Oh hold up! No, there are plenty of different types of roses. We just held a Facebook Live event with our resident expert, Karen Jurgensen, and boy, let me tell ya… I learned a lot and for those folks who haven’t seen it, the video lives on our Facebook page HERE. It’s well worth the watch if you want to grow great roses!
There are rugosa roses, floribunda, grandiflora and more. Watch Karen’s video and check out our LEARN article on the different types of roses. PS, the Hybrid Teas carry one flower per stem and require the most care in our climate (they are hardy to zone 6 or 7), grandifloras also have one flower per stem but the flowers are grand aka large. FloriBUNDA gives an aBUNDAnce of flowers on one stem and rugosa shrub roses are the hardiest.
Oso Easy ‘Urban Legend’ shrub rose
One common problem, Karen says, is roses that do not get enough sunshine! Roses, all of them, prefer 8 hours of sun or more. They’re also heavy feeders. When planting give them a dose of mycorrhizae.
Those cool tree roses aren’t hardy here! Karen says put them in the garage beginning around Thanksgiving and bring them out sometime around Easter. Make sure you continue to water it and protect the graft union from freezing. (You can see the graft union on the video)

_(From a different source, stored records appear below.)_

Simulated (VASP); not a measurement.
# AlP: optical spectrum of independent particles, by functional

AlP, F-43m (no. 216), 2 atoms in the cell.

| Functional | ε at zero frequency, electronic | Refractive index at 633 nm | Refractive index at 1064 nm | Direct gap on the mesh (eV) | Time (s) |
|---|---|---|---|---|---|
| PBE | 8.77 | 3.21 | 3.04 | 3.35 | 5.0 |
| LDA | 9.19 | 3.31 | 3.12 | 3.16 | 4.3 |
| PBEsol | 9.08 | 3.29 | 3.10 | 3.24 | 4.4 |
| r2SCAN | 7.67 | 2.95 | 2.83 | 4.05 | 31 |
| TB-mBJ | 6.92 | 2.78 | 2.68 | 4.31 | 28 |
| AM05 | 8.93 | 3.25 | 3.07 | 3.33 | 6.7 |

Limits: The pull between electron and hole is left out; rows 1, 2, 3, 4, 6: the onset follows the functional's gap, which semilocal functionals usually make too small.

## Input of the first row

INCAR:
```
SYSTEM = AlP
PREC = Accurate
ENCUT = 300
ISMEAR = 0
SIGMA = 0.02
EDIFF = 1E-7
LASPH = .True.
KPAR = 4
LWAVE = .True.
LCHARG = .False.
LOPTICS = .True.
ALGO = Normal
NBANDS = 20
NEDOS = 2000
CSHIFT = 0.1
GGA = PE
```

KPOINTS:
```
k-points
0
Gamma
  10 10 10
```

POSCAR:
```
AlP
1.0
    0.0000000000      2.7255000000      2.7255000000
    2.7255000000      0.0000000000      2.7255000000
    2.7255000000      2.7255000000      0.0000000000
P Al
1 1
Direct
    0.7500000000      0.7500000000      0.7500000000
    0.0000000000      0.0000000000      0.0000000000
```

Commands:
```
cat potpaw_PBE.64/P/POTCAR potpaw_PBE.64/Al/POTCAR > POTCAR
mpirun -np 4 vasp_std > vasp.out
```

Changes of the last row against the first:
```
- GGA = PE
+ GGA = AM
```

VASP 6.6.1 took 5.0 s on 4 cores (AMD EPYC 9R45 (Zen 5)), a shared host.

It’ a little known fact… The oldest living rose is located outside a church in Germany and is believed to have been planted sometime around 1300!! Our own roses can live 30 to 40 years if well cared for.
Karen’s Quick Tips:
- Prune only one-third of your shrub at a time
- Use red cedar mulch to deter insects – an organic method!
- Don’t fertilize your rose when you FIRST plant it, Gertens roses already have a slow release fertilizer in with the pot you purchased. You can burn those feeder roots if you add more.
- Use Rose-tone, an organic slow-release fertilizer the following spring and then after the first flush of flowers.
These are but a few of Karen’s tips!